There are three definitions for aggregation:

c1 + c2 = c (4)*

v1 + v2 = v (5)*

s1 + s2 = s (6)*

We have four equations fixating the dynamics of the structure of production: in each department, one for the value composition of capital (c/(c + v)) and one for the rate of surplus-value (s/v):

c1 : (c1 + v1) = γ1 (7)*

c2 : (c2 + v2) = γ2 (8)*

s1 : v1 = ε (9)*

s2 : v2 = ε (10)*

(These 10 equations, together with the condition v1 + s1 = c2 (condition F) comprise the model for simple reproduction analysed in §2.)

The ratios γ and ε may in principle be estimated; here, however, they are fixed, for analytical purposes.

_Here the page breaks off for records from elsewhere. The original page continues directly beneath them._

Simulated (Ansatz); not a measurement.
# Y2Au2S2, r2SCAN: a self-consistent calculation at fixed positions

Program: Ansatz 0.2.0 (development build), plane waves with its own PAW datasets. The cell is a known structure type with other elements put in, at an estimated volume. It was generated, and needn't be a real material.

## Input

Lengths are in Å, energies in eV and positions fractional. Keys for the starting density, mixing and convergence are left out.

For the model of expanded reproduction the crucial element is α, the rate of accumulation out of surplus-value (commented upon below), which is defined as follows:27

(∆c1 + ∆v1) : s1 = α1 (11)

(∆c2 + ∆v2) : s2 = α2 (12)

Where ∆c and ∆v have the same proportions as in (7) and (8):

∆c1 : (∆c1 + ∆v1) = γ1 (13)

∆c2 : (∆c2 + ∆v2) = γ2 (14)

Thus there is no technical change – at least no change in the value composition of capital (assumption b).

The remainder of (potential) surplus-value is the ‘unproductive consumption’ (u) by or via capitalists:

u1 = (1 − α1) s1 (15)

u2 = (1 − α2) s2 (16)

Thus ‘hoarding’ is abstracted from.

The rates of accumulation, α1 and α2, may in principle be estimated (elsewhere Marx further theorises α as a necessary force in capitalism). Here, however, α1 is fixed, for analytical purposes; α2, on the other hand, is taken for a semi-variable. Its starting intended value is that of the previous period (see below), but within the period it acts as a result. Unproductive consumption u2 varies accordingly. In this way, Marx’s account short-cuts adaptation after any changes in the system (α, γ, ε); it also precludes downward spiral effects: effective overproduction is ruled out. Any potential overproduction (given a rate of accumulation α1) is absorbed via the adaptation in α2: either by unproductive consumption (for means of consumption) or by accumulation (for means of production).28

Finally expanded reproduction and proportionality is defined by the condition:

(v1 + s1) − ∆c1 = c2 + ∆c2 (17) = (J)29

It centres the analysis on the interconnecting exchanges between the two departments.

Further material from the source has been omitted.